Getting the MTA Back on Track

Danny Valdes Jun 4, 2009


MTA board members and observers alike say getting the MTA’s finances in order is a necessary part of the solution. At a recent finance committee meeting, nonvoting board members Norman Brown, legislative director of the New York State Council of Machinists, and Ed Watt of the Transport Workers Union moved that the board reconsider its position on Federal Transit Operating Aid.

As of now, all federal aid to the MTA must be applied to the capital budget. This is unacceptable to Brown. “It prejudices the system against operating funds,” he says. “If you’re in an ass-kicking contest, you want two legs. Refusing that money debilitates the system and the MTA politically. By limiting the solutions available, the MTA is really forcing future riders and stakeholders to pick up the cost of past capital debts.”

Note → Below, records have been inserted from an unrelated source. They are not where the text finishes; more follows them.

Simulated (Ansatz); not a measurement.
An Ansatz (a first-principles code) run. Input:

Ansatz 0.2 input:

Brown argues there are several ways to incorporate federal dollars into the operating budget. “You could create a situation where the feds would match local operation money dollar for dollar. Or you could do something where the fed pays for operating money that already goes to capital projects, or operating dollars that are used to pay debt service. The options are out there.”

A study by the Drum Major Institute for Public Policy on the MTA budget crisis disclosed that in 2009 the MTA received just 8 percent of its revenue from state and city subsidies.

Wiley Norvell of Transportation Alternatives adds, “We need more recession-proof revenue for the MTA.” His organization supports using congestion pricing on vehicle traffic and implementing East River bridge tolls as a source of revenue for the MTA.

These options, says Norvell, “are the great untapped revenue stream for the MTA. We’re talking hundreds of millions that could expand service and provide funding for the capital program.”

Paul White, executive director of Transportation Alternatives, argues the MTA can no longer continue pushing its debt on the backs of riders. “Transit riders in New York already pay a greater share of the ride than any other transit system in the nation,” he said.

According to a Straphangers Campaign report, “About half the cost of running the Metropolitan Transportation Authority is covered by fares. That currently is about $4.2 billion, or some 52 percent of operating costs,” versus a national average of 32 percent.